He says: “I think what we have been able to do is build a caring community, a learning community and a davening community.”

Many congregants are transplants to the Washington area. “For those Jews, they do not have family here, and we are their safety net. We need to be there for them when they need us.” There already was a chevra kadisha, a funeral practices committee.

“But we did develop a chesed committee,” he says, noting other synagogues have them, too. “There are people for whom their path to Judaism is acts of chesed, acts of kindness.”

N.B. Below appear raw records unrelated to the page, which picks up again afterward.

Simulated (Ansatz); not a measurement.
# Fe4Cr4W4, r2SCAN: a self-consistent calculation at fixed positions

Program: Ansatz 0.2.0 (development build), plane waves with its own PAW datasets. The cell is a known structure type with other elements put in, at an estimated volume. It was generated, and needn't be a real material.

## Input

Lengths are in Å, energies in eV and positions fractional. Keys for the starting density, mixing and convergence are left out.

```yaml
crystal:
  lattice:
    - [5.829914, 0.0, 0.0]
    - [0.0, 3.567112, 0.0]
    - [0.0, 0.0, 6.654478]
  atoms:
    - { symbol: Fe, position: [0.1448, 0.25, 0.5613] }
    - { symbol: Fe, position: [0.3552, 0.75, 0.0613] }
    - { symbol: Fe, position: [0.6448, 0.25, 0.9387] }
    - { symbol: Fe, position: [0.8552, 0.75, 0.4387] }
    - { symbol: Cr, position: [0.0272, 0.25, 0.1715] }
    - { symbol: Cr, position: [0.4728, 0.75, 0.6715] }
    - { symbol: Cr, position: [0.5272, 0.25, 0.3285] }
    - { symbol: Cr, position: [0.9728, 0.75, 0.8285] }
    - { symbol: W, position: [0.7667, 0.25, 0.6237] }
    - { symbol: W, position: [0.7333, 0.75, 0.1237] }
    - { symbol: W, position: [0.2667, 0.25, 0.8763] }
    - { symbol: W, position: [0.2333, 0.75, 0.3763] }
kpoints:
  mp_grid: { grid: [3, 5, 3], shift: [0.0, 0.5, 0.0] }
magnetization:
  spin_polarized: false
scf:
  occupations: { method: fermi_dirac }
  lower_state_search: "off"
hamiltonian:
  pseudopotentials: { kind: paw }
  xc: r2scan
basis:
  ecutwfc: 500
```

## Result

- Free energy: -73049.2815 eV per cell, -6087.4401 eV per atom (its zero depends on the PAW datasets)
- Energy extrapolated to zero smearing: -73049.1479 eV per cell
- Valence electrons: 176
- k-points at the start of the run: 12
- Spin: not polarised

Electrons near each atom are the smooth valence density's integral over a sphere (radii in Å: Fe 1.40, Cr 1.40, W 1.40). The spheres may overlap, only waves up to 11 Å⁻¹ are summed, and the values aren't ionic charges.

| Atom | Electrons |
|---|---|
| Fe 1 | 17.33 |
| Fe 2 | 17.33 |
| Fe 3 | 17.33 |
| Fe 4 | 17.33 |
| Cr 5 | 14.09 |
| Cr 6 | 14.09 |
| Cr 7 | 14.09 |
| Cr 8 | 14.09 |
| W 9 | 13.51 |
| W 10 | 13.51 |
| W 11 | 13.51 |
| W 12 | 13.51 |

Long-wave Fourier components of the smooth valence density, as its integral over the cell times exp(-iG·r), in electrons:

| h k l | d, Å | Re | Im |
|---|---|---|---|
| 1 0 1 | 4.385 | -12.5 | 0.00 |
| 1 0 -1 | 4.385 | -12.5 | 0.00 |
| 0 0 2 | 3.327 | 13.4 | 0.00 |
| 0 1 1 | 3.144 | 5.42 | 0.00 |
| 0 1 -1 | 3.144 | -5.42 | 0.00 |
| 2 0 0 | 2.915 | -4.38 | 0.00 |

“He is just a real mensch,” says Stuart Eizenstat, the former ambassador and expert adviser to the State Department on Holocaust-era issues., and who Fishman says taught him a lot about the Nazi era through his work on the well-being of Jews around the world, especially on behalf of Holocaust victims.

Eizenstat recalls that Fishman went out of his way to offer comfort following the 2013 death of Eizenstat’s wife, Frances, including leading shivah minyans and taking care of arrangements for then-Vice President Walter Mondale to speak at the memorial service for her. The rabbi again went out of his way to be helpful to Eizenstat who was bringing a program to Ohr Kodesh marking the fifth anniversary of her death, with an organization the couple was long involved with, the Defiant Requiem Foundation. It is devoted to the story and lessons of the prisoners at the Terezin concentration camp who turned to music and arts as a way of defying Nazis by maintaining their humanity.

“He attends virtually every morning minyan. And he doesn’t try to lead the service, he lets others do it. He does a quick drash for it,” Eizenstat says. He says he has seen Fishman’s “evolution as a Conservative rabbi,” as Ohr Kodesh moved toward including women in more roles.

Congregants lead weekday minyanim, having learned while youths or as adults. “Some lead minyan during shivah at shivah homes,” Fishman says, which adds to a sense of community at the synagogue, which has 450-member households.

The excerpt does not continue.